With what few clues I am left (/var/log/messages ends before any errors that would explain), and having disabled Heartbeat’s fencing as much as possible, it appears that the ocfs2 filesystem’s built-in fencing is freezing the system, lest the filesystem be corrupted. Unfortunately I have no idea how to debug this with what I have. Or even confirm that it is the case. Other possibilities are welcome, if anyone can supply them.
Exacerbating this is the fact that I have no other “user-mode heartbeat” generator other than HA Heartbeat’s to test with, and Heartbeat demands that the Ocfs2 Filesystem resource be a clone, so that I have to reboot multiple systems afterwards, not just one.
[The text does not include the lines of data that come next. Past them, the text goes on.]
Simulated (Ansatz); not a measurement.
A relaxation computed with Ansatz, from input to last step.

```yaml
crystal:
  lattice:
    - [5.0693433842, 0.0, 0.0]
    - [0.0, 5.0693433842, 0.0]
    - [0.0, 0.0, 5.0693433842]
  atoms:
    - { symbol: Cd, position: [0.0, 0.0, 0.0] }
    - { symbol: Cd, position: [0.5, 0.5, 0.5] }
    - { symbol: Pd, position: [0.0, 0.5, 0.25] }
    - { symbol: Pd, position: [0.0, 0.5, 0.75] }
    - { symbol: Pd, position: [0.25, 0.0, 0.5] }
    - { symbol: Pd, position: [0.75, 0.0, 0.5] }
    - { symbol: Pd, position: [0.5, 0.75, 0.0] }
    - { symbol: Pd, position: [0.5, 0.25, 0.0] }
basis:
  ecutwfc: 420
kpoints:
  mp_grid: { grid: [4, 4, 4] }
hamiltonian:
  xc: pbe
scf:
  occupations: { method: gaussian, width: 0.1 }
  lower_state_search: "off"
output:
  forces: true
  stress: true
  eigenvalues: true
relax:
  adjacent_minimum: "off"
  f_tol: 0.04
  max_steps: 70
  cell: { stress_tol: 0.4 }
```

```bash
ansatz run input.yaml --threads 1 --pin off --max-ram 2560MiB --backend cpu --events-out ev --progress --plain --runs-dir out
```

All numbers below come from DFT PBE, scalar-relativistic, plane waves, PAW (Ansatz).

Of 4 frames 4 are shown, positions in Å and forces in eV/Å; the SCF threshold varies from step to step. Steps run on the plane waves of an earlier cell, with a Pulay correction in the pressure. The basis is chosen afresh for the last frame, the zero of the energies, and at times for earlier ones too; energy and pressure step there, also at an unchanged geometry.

Please, can anyone shed light on this? Or at least provide suggestions as to how I can:
-
test ocfs2 user mode heartbeat with a program other than Linux-HA Heartbeat, if such a program exists.
-
cancel, limit, or disable any ocfs2 fencing. Or at least work around it for long enough to at least get some useful error messages logged. Yes, I am aware this could cause file corruption on the ocfs2 filesystem. However, there will never be anything useful on the ocfs2 filesystem unless I can get this fixed.
-
use the Linux-HA Heartbeat V2 Filesystem resources to mount and monitor ocfs2 in file-based heartbeat mode, or
-
otherwise usefully approach this horrible mess.
I apologize for the complaints but this problem seems to be designed to be undebuggable in any ordinary way.
Note: in the above I have tried to distinguish between the “heartbeat” signal used by ocfs2 and the “Heartbeat” linux-HA software by always capitalizing the latter.